L13-Attention

HHZZ included in UMich-EECS-498

2025-04-19 552 words 3 minutes

Contents

Attention Mechanisms in Neural Networks

introduction

What if Seq to Seq models processed long long sequences?

Attention Mechanisms

the core idea is that using weighted sum, and the coefficient can be learned from the model itself

In math, we do not actually care that wether input is a sequence or not.

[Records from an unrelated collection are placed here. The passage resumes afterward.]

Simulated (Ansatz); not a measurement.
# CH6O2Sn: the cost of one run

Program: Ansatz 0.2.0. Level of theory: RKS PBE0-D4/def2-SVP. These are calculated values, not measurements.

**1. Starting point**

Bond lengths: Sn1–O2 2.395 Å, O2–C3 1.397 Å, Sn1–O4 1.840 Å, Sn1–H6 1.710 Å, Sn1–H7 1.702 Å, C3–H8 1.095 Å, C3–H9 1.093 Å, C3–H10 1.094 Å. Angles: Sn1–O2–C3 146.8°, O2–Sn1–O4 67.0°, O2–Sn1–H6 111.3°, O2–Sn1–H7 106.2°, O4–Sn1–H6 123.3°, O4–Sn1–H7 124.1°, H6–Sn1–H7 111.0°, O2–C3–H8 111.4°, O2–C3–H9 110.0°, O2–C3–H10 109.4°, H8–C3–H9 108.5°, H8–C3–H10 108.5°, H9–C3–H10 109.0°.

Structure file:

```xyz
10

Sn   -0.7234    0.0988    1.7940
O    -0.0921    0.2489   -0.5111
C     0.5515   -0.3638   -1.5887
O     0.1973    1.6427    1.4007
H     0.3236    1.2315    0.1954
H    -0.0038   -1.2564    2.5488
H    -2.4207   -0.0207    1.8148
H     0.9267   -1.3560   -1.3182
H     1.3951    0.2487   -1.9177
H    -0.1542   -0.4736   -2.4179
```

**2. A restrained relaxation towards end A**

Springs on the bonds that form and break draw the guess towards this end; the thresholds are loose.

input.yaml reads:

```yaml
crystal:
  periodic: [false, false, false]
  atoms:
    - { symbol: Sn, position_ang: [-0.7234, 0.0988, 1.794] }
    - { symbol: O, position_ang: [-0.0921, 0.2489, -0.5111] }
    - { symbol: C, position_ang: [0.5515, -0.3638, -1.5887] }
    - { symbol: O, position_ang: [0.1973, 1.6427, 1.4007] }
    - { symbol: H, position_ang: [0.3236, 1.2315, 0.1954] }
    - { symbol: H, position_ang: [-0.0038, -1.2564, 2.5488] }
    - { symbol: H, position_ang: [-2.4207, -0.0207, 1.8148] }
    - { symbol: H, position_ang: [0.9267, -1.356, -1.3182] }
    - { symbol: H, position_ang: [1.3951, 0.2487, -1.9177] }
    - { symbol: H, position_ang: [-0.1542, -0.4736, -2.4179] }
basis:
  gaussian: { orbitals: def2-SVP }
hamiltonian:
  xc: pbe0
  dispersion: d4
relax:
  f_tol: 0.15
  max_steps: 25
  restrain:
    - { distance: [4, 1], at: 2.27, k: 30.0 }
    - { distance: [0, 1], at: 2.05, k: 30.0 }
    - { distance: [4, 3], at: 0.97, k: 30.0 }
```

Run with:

given hidden states $h_i$ and the context vector $c$, we can calculate the attention weights as follows:

$$ e_{t, i, j} = f_{att}(s_{t-1}, h_{i,j}) \ a_{t, :, :} = softmax(e_{t, :, :}) \ c_{t} = \sum_{i,j} a_{t, i, j} h_{i,j} $$

“Show, attend and tell” ICML 2015, which setoff “X, Attend, and Y” 😆

Attention Layers

then we wanna abstract this attention mechanism into a general attention layer, as so many work proves that attention mechanism is a crucial component in neural networks

Inputs:

Query vector $q$, Shape: ($D_Q$,)

Input vector $x$, Shape: ($N_X$, $D_Q$)

Similarity function $f_{att}$, at first is (scaled) dot production

Computation:

Similarity: $e$, Shape: ($N_X$, ), usually $e_i = q*X_i/\sqrt{D_Q}$

Attention weights: $a$, Shape: ($N_X$, )

Output vector: $y = \sum_{i=1}a_i x_i$, Shape: ($D_Q$, )

now then we turn into matrix form:

Inputs:

Query matrix $Q$, Shape: ($N_Q$, $D_Q$)

Input matrix $X$, Shape: ($N_X$, $D_Q$)

Computation:

Similarity: $E = Q*X^T/\sqrt{D_Q}$, Shape: ($N_Q$, $N_X$)

Attention weights: $A = softmax(E,dim=1)$, Shape: ($N_Q$, $N_X$)

Output vector: $Y = A*X$, Shape: ($N_Q$, $D_Q$)

$X$ was used twice (for similarity and output), and we wanna separate them into two matrices to make it more clear and flexible… KQV! 😉

Inputs:

Query matrix $Q$, Shape: ($N_Q$, $D_Q$)

Input matrix $X$, Shape: ($N_X$, $D_X$)

Key matrix $W_K$, Shape: ($D_X$, $D_Q$)

Value matrix $W_V$, Shape: ($D_X$, $D_V$)

Computation:

Key vectors: $K = XW_K$, Shape: ($N_X$, $D_Q$)

Value vectors: $V = XW_V$, Shape: ($N_X$, $D_V$)

Similarity: $E = Q*K^T$, Shape: ($N_Q$, $N_X$)

Attention weights: $A = softmax(E,dim=1)$, Shape: ($N_Q$, $N_X$)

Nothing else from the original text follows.